Opinion
Decided November 1st, 1906.
Appeal — Agreement as to Facts in Lieu of Transcript of Record — Sales in Equity — Parties — Beneficiary Under a Trust Represented by the Trustee.
An agreement by counsel in an equity cause that certain facts, with the docket entries, shall constitute the record for the Court of Appeals in lieu of a transcript of the original papers, as provided by Code, Art. 5, § 39, is ineffectual, and the appeal in such case will be dismissed.
Land was devised to trustees for the use of one J during her life, the property at her death to descend to her heirs, and full power of sale and reinvestment was given to the trustees. Upon a bill by creditors of the testator, a decree was made appointing a trustee to sell the property to pay debts. The purchaser at the sale objected to the title on the ground that a brother of the life tenant had not been made a party. Held, that the testamentary trustees, who were parties to the cause, represented the interest of all persons beneficially interested under the trust, and that consequently the brother of the c.q.t. for life was bound by the decree, since Code, Art. 16, sec. 173, provides that in suits where the entire estate to be affected by the decree is vested in trustees with a power of sale, such trustees shall represent the persons beneficially interested under the trust, and in such cases it is not necessary that these persons be made parties to the suit.
Decided November 1st, 1906.
Appeal from the Circuit Court for Baltimore County.
The cause was argued before McSHERRY, C.J., BRISCOE, SCHMUCKER, JONES and BURKE, JJ.
Charles J. Bouchet and Wm. G. Towers, for the appellants.
Howard Bryant (with whom was O. Parker Baker and J.W. Bryant on the brief), for the appellees.
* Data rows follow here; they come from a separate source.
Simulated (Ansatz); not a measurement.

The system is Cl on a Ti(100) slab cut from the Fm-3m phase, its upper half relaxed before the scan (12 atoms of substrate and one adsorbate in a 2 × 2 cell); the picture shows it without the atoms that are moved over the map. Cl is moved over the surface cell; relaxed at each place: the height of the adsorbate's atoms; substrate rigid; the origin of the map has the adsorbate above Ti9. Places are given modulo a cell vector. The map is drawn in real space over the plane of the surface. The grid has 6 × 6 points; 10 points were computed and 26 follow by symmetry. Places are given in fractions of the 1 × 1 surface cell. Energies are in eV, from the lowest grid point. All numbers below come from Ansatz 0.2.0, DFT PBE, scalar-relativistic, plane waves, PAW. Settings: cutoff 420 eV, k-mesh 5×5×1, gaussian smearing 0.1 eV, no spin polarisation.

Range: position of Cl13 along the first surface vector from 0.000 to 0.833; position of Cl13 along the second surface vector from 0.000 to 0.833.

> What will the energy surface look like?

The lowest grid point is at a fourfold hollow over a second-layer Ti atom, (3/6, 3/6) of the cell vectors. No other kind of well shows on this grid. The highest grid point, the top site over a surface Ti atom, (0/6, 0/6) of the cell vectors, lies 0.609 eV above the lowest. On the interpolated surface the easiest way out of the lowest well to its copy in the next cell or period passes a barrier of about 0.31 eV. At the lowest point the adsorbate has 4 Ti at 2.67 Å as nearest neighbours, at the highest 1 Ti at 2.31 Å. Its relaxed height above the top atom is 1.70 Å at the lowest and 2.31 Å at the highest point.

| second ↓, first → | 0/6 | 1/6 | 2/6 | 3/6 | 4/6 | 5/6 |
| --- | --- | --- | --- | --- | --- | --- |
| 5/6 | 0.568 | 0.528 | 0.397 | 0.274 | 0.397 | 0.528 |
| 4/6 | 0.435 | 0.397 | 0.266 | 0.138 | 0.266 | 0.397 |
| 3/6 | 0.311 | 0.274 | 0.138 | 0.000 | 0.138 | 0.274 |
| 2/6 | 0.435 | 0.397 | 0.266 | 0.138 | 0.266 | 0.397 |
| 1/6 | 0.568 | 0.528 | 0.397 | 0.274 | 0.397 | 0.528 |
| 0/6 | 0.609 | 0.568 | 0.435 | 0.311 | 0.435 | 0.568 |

These are appeals taken by Edward P. McDevitt and the Convention of the Protestant Episcopal Church of the Diocese of Maryland from a decree of the Circuit Court for Baltimore County, dated April 3rd, 1906. By an agreement as to facts filed in the Court below, it appears that by the second item in the last will and testament of Julia A. Myers the property involved in this controversy was devised as follows: "I give and devise all the land and improvements situate in Baltimore County and the State of Maryland now belonging to me, and which were devised to me by the will of my father, the late John S. Stansbury, unto Alexis Joseph Myers and Julia S. Frary in trust for the use, benefit and behoof of Julia M. Frary, daughter of the said Julia S. Frary, so that Julia M. Frary may receive and take the rents, issues and profits thereof during her life, which are to be paid into her hands and not into another, whether claiming by her authority or otherwise, and after her death the said property to descend to her heirs absolutely according to the now existing laws of the State of Maryland, with full power to the said trustees, their successors and assigns to sell the same, or any part or parts thereof, and to execute such contracts, deeds or conveyances that may be necessary or required, and to reinvest the proceeds of any such sale or sales on like trusts as are hereby declared in reference to said property, including the power of sale and reinvestment, and with power also to said trustees, their successors and assigns to lease the said property, or any part or parts thereof for such rent or rents, and for such term or terms as they may think right and proper, and to execute such lease or leases thereof as may be necessary and required."
The personal estate of the testatrix being insufficient to pay her debts, a creditor's bill was filed for a sale of the property, and a decree was passed in the cause appointing John S. Ensor and Howard Bryant, trustees, to make the sale. The property was sold by the trustees to the appellants, and reported to the Court, and was finally ratified and confirmed after due publication of the usual order nisi. The trustees under the will and Julia M. Frary, the life tenant, are parties to the cause. No exceptions were filed to the final ratification of the sales, but the purchasers refused to comply with the terms of sale and accept the property. Whereupon the trustees filed a petition in the cause praying for a resale of the property at the risk of the appellants, who resisted a resale at their risk upon the ground that a living brother of Julia M. Frary, the life tenant, was not made a party to the suit, and therefore, it is alleged, that his interest as tenant in remainder under the will of Julia A. Myers did not pass to them under the sales. The application for the resale was heard by the Court upon the petition and answer. The Court ordered that the property be resold at the risk of the former purchasers, the appellants, unless within ten days from a service of a copy of the order the purchasers should pay to the trustees the amount of the purchase-money, with interest as provided by the decree. From this order these appeals were taken.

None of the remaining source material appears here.